Imagine telling people you live in Mucky Lane, Long Tongue Scrog Lane, Solid or Catherine Slack!

Huddersfield is a town with a 4,000 year history and probably as many streets.

We can all have a good guess where Wakefield Road, Valley Court and Victoria Avenue got their names - but what of the more bizarre ones, like Twinge Lane in Halifax, Paris in Scholes and Doubting Lane in Dewsbury?

Historian George Redmonds says in the past, street and place names could be descriptive, such as Mucky Lane and Old Earth in Elland.

Or they were borrowed from prominent cities like Leeds, York and London, as the Ramsden family, who owned the manor of Huddersfield, did in the 1800s. Threadneedle Street in the town centre was taken from the street in London which houses the Bank of England.

He said: "It was done as you might name a child - you sat down and said, 'What shall we call it?'

Mr Redmonds believes Solid in Lockwood came from saliht, an Old English word meaning 'growing with willows', but he said: "There are no early spellings so we can't be sure."

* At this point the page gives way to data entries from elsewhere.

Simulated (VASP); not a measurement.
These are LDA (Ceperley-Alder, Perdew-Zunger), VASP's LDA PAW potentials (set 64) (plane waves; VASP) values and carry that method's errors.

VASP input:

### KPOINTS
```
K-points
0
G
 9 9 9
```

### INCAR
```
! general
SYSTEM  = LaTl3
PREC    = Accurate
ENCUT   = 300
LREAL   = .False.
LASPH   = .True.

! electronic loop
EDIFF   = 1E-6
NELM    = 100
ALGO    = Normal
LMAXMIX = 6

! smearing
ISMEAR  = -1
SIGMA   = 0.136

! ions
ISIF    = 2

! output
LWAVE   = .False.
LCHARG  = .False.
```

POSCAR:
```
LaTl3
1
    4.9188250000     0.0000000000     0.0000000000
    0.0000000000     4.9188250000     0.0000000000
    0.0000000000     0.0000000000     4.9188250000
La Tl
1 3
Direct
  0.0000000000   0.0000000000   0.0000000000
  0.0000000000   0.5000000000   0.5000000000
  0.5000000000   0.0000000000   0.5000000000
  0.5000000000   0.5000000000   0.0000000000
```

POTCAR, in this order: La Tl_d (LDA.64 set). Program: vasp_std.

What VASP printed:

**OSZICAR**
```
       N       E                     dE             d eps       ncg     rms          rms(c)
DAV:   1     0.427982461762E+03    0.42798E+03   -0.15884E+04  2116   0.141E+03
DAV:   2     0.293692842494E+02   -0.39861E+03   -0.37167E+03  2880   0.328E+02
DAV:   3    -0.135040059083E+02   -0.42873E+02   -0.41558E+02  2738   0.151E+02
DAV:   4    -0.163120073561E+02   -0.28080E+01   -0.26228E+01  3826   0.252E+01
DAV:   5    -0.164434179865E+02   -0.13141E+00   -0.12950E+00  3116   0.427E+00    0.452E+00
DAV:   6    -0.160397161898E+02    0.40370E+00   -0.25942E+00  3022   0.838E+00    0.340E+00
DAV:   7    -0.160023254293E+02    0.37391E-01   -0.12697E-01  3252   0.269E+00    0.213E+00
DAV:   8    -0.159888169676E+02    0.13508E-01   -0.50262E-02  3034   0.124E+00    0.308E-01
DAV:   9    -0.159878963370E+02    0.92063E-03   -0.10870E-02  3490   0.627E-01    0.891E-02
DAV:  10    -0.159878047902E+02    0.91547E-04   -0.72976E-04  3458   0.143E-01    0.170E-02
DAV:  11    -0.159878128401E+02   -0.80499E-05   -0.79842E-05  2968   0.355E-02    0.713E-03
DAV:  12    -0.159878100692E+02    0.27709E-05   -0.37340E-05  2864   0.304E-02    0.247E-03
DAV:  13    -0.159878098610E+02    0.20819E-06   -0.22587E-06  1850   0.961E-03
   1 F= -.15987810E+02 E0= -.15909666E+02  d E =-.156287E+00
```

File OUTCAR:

And although it's a bizarre name, he says the origins of Long Tongue Scrog Lane are quite unremarkable.

He said: "Scrog is a dialect word meaning scrubby - the lane is Scrog Lane, but it runs along a narrow field which looks like a long tongue!"

Mr Redmonds has written a book about where Huddersfield place names come from - and he can explain how Scapegoat Hill got its name.

He said: " It used to be Slipcote Hill. It was an area of pasture in a manor until it was opened up to settlement in the late 1700s.

"It's likely the people who went to live there felt they had been sent into the wilderness, like the Old Testament scapegoat - so we can speculate that's where the name came from!"